Rick and Morty Season 3 Review: The Schezwanining Installment 1

Zach Rainey, Entertainment Editor



Rick and Morty has finally hit the mainstream, and as a longtime watcher and fan, it feels good to see it finally get such immense recognition (not all necessarily good) and praise. With this in mind, a show filled with such nihilistic, graphic, cleverly brutal humor and a quest for Schezwan Sauce feels fitting to review in a high school newspaper, so let’s go!

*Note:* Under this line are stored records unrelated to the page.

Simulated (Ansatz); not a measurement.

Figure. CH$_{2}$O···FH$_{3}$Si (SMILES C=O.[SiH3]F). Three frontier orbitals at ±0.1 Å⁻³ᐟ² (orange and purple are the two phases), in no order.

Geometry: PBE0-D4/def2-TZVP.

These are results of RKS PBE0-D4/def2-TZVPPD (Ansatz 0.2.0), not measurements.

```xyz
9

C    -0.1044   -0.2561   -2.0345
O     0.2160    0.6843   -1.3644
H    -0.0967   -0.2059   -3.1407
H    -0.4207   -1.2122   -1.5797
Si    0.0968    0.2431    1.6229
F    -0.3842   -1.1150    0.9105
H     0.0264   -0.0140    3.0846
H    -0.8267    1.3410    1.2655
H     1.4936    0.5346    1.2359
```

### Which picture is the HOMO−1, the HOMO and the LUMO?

Rick and Morty Season 1 set the stage and setting for this animated series through its interesting settings, themes, and dark humor; Season 2 began building on this base by dabbling in developing and exploring the characters and their experiences with the obscurity and antics Rick and the uncaring multiverse as a whole throw at them. Season 3 takes Season 2’s development and ran with it further, incorporating experimentation with more ‘arc’ like storytelling instead of the pure, more episodic format commonly used. Season 3 injected itself with even more dark and crazy humor than we expected from the show. But perhaps most importantly, the show goes deep into just how controlling, sad, and nihilistic Rick is and how his influence and actions are truly affecting his family and, not surprisingly, the multiverse as a whole.

The season blasted off with a universally praised and loved first episode, “The Rickshank Redemption.” This episode completely inverted the season 2 finale and shot it in the head with Rick framing this entire selfless act as a massive Machiavellian scheme where he is able to destroy the Galactic Federation (after years of fighting them and the death of his best friend, Birdperson and overall being the major deterrent to his almost godlike brilliance and shenanigans in the universe) and doing severe damage to the council of Ricks. The council represents everything he stands against.

This culminated in Rick pushing Jerry out of the family when Beth was presented with either Jerry or him, essentially giving him control of the family and effectively becoming the master of every universe he could visit. There was no Jerry to call him out on using Morty for his work and adventures. There is no longer a Galactic Federation to prevent him from doing, stealing, destroying, killing who or whatever he wants in the galaxy and settling the score between them and avenging Birdperson and his allies.

There is much less opposition from the other Ricks if he does something particularly bad in a multiversal sense and becoming (at least for now) a non-threat. Ultimately, this results in Rick winning and gaining control and/or payback against every major force that has ever wronged or has not been a convenience to him and gotten him one step closer to the Schezwan Sauce.